"Ow," I mutter as I fiddle in the dark with the lock on my hut’s door.
I have walked back from a bar where I’ve watched No Country For Old Men, and I felt some affinity as Llewelyn Moss drags his battered body across the Mexican border whilst Chigurh stitches his various wounds in a bathroom*.

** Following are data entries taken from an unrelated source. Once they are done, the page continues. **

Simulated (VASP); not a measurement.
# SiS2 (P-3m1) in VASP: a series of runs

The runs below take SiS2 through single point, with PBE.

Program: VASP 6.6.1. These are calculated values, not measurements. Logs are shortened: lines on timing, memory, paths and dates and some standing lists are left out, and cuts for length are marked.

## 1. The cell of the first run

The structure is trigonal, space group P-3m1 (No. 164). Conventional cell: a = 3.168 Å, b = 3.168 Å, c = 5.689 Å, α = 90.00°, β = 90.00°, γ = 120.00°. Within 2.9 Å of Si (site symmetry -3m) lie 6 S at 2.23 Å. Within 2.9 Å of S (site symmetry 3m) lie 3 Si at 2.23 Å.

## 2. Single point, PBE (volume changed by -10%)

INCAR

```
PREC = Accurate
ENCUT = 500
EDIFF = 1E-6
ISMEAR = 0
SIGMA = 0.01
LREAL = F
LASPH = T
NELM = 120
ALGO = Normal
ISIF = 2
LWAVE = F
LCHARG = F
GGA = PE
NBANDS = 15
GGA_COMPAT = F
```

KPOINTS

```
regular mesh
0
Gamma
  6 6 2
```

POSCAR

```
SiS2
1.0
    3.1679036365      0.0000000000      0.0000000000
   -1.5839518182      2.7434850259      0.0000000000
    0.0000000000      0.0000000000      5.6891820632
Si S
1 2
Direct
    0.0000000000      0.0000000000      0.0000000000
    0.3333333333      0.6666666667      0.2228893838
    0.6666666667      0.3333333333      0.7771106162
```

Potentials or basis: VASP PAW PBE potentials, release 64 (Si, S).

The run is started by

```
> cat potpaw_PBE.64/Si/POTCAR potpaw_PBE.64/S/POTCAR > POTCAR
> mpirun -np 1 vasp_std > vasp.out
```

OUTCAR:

My body voices wealth of complaints, a male voice choir of nags. A third degree burn on my ankle weeps – a result of an ill-advised dalliance with a petrol soaked flaming length of rope – whilst the remaining flesh around it, by the end of a day walking on it, is inflamed and swollen. Burnt shoulders – a difficult to avoid hazard of five hours of snorkelling – have resulted in rather unpleasant sweat blisters, which gross me out, and nips from territorial Trigger Fish provoked whilst diving pepper my body, which whilst not leaving any long term damage nor being especially painful at the time certainly hurt my feelings.
Oh, and I have been bitten by lots of flies. Oh, and scratched by coral. Oh, and stung by microscopic jellyfish (I assume).
I lock my door and whimper. Tomorrow I will be strong.
*Oh, Spoiler alert! That’s what I’m supposed to say** right?
** Oh… before I say the spoiler, not down here. I get it now.